Below are my impressions from shooting during the seminar, along with some background on each lens and why the Megadap matters if you like mixing mounts.


Sigma 28–45mm f/1.8 DG DN | Art — zoom that behaves like a prime

This is one of those lenses that changes your mental kit list. It’s the world’s first full-frame zoom that holds f/1.8 across the range, and it really does behave like a set of very nice primes — sharp straight through the frame, with pleasing rendering and bokeh. For event and photojournalism work, the focal spread is beneficial: 28 gives you room, 35–40 is classic documentary/portrait territory, and 45 brings you in when you need it. The autofocus system (Sigma’s HLA / high-response linear actuator implementation for the DN line) is quick and smooth for stills and video. On the Z9 via the Megadap, it focused responsively and provided the shallow depth of field I wanted without the hunt or lag you sometimes expect when adapting lenses.

Practical notes: it’s larger than a typical 35mm prime, but not uncomfortably so. I liked how the zoom feels balanced on the Z9 and how usable f/1.8 was at 28mm for low-light seminar shooting.

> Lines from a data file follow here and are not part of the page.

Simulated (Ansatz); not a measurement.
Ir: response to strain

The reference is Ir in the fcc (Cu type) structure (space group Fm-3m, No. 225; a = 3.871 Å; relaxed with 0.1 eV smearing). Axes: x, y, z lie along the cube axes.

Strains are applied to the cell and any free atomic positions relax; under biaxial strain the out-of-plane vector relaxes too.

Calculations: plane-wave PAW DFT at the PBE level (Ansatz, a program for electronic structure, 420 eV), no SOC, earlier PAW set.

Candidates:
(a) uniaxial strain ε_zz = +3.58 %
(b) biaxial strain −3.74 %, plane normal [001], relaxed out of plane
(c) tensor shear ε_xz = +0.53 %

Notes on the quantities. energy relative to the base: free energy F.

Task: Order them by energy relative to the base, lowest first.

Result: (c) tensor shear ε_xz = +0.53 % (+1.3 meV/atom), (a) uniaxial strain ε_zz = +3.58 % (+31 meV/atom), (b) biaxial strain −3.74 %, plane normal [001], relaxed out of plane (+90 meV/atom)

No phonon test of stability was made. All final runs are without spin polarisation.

Sigma 135mm f/1.4 ART — a portrait lens that eats background and serves it back soft

If you shoot portraits, editorial headshots, or want a super-tele short-portrait lens, the 135/1.4 is the kind of lens you’ll want to spend time with. It’s big and solid — you can feel the engineering — and the optical performance is what you expect from Sigma’s ART line: subject separation, gorgeous bokeh, and excellent resolution. It’s not a pocket lens, but it gives you that “subject pops out of the frame” look that single-lens portraits benefit from. On the Z9 with the adapter, it tracked and locked on without drama in my sampling of seated-portrait shots and candid captures.

Practical notes: Weight and size are crucial considerations if you plan to hold your device all day. If you have the room in your bag and the shooting scenario calls for long, shallow-DOF portraits, it’s worth it.

[NIKON Z 9, Sigma 135mm F1.4 DG DN | Art, Mode = Aperture Priority, ISO 160, 1/250, ƒ/1.8, (35mm = 135)]

The Megadap ETZ21 Pro+ adapter — the unsung hero

What made shooting those two Sigma lenses on a Nikon Z9 straightforward was the Megadap ETZ21 Pro+ (Sony E-mount lens → Nikon Z-mount body) adapter. There’s a lot of adapter options out there; the Megadap Pro+ sits near the top of the list because it supports electronic communication, AF, aperture control, and it’s built with practicalities in mind: weather sealing, improved electrical contact plating, customizable buttons, and mechanical upgrades that make lens mounting/release more robust. In short, it’s designed to keep modern electronic lenses functional when moved between ecosystems.

Two detail points worth calling out:

  • Thickness / mechanical fit — some cheaper adapters add significant spacing or play that can affect infinity focus or mount robustness. The Megadap family advertises a thin adapter ring (listings specify a 2 mm dimension for related models), which helps preserve flange distance and optical behavior when adapting FE lenses to Z bodies. That thin-but-solid construction matters — it’s part of why my adapted lenses focused accurately on the Z9.
  • Real-world AF & performance — reviews and hands-on tests (including long-form reviewers who’ve used the ETZ21 Pro/Pro+ on high-res Nikon bodies) report that AF performance for many modern Sony/third-party FE lenses is very usable — single-shot AF and subject lock are reliable for stills. Continuous tracking performs well with lenses that have fast AF motors. That matches my experience at the seminar: no noticeable drop-off in AF responsiveness or tracking for the Sigma lenses I tried. As always, results vary lens-by-lens, and firmware updates for both lens and adapter can improve behavior.

A few takeaways for people who shoot events and stories

  • Suppose you’re considering the Sigma 28–45mm. In that case, it’s a great one-lens solution for low-light, documentary, and interview situations where you want the look of primes but the flexibility of a zoom. It’s become one of those lenses I’d reach for when I need speed and range in a compact kit.
  • The 135/1.4 is a specialty tool — offering huge payoffs for portraiture and subject isolation. However, be prepared for a heavier carry and to budget time for composition, as the shallow depth of field requires deliberate framing.
  • If you need to mix-mount lenses on a Z-body, a high-quality adapter like the Megadap ETZ21 Pro+ is a practical option that preserves AF and electronic functionality for many lenses, which can save you from buying duplicate glass across ecosystems. Do check compatibility lists and keep adapter firmware up to date.